One of the things that I’ve had to do to help me evolve into the person I want to be is to talk to myself in a very thoughtful way.
I often tell my clients is to talk to themselves like they would their cherished child that they love to death, their niece or their nephew, or their grandchild, which is just the most precious thing in the world. And think about what you’ve just said in your mind to yourself. And would you say that to them? And if you would, and it’s negative, then we have some other work to do. But generally, if you would not say that to someone you love the most, you should not say it to yourself, even in your mind. And it would help if you certainly didn’t say it out loud.
First, we think it, then we have this conversation internally, and then we say it. But each of those steps creates more power behind it. So when you say negative things about yourself frequently, it’s tough to get anything other than those negative things. For example, it’s complicated for people to lose weight when losing weight and keep it off because they never visualize themselves as thin. They always still felt fat or the negative word or overweight. So even when you lose weight, but you never changed your self thought and yourself thinking, you’re going to gain that right back because your mind says, “I am that person. I am this fat person.” So then your body has no choice but to follow that then, and that’s what happens.
So we have to watch the self-talk that we do. We have to be loving and forgiving of ourselves and treat ourselves very kind and know that this life is just a journey. It’s a process. And there’s nowhere in there where it was like, “You’re going to do everything perfectly the first time. You’re not going to make many mistakes. You’re never going to end up somewhere you don’t want.” What it is, is that every failure is a learning process. Everything that we’ve done wrong gives us more information. Everything that we think can become our reality. And if you’re living in a fact that you don’t like, one of the first places you have to go is, what is your self-talk?

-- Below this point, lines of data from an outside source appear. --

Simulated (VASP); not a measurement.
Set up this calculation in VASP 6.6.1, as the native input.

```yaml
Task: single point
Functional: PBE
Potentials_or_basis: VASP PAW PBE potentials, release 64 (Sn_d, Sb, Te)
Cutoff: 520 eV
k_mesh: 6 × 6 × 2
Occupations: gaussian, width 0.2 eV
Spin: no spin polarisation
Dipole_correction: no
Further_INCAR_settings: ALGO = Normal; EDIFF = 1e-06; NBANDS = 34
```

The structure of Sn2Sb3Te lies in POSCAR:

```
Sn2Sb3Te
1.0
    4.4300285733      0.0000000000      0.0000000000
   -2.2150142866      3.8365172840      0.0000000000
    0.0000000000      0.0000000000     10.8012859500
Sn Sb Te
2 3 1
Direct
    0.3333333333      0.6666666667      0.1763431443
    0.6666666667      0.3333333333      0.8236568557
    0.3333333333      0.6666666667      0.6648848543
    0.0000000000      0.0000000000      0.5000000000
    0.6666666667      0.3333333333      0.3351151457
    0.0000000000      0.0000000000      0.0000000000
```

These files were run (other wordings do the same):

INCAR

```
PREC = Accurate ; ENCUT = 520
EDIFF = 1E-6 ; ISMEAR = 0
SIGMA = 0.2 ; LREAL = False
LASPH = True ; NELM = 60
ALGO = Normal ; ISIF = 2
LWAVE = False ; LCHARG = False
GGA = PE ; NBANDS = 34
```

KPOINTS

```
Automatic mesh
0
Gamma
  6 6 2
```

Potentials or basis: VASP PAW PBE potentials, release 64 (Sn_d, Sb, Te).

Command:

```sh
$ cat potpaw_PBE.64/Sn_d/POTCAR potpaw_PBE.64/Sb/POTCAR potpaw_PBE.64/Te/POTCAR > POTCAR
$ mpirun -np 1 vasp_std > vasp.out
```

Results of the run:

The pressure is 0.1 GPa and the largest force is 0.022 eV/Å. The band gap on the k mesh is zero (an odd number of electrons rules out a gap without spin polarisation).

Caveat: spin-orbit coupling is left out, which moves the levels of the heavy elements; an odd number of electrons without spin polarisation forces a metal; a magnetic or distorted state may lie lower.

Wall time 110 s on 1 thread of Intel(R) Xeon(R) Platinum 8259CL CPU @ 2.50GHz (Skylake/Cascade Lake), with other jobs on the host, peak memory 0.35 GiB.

What is that belief system that you have? What do you say to yourself when you make a mistake? What do you say to yourself when you’re mad about how the day is going. If it’s not kind and forgiving and allowing room for things that are not going well, then we’ve got to shift that. You’ve got to start saying, “It’s okay. You’re doing a great job. You’ve made it thus far.
Tomorrow is a new day, and we can do this over again.” So you’ve got to find a way to be kind, loving, and forgiving to yourself, and then being that way to other people is a natural benefit of that.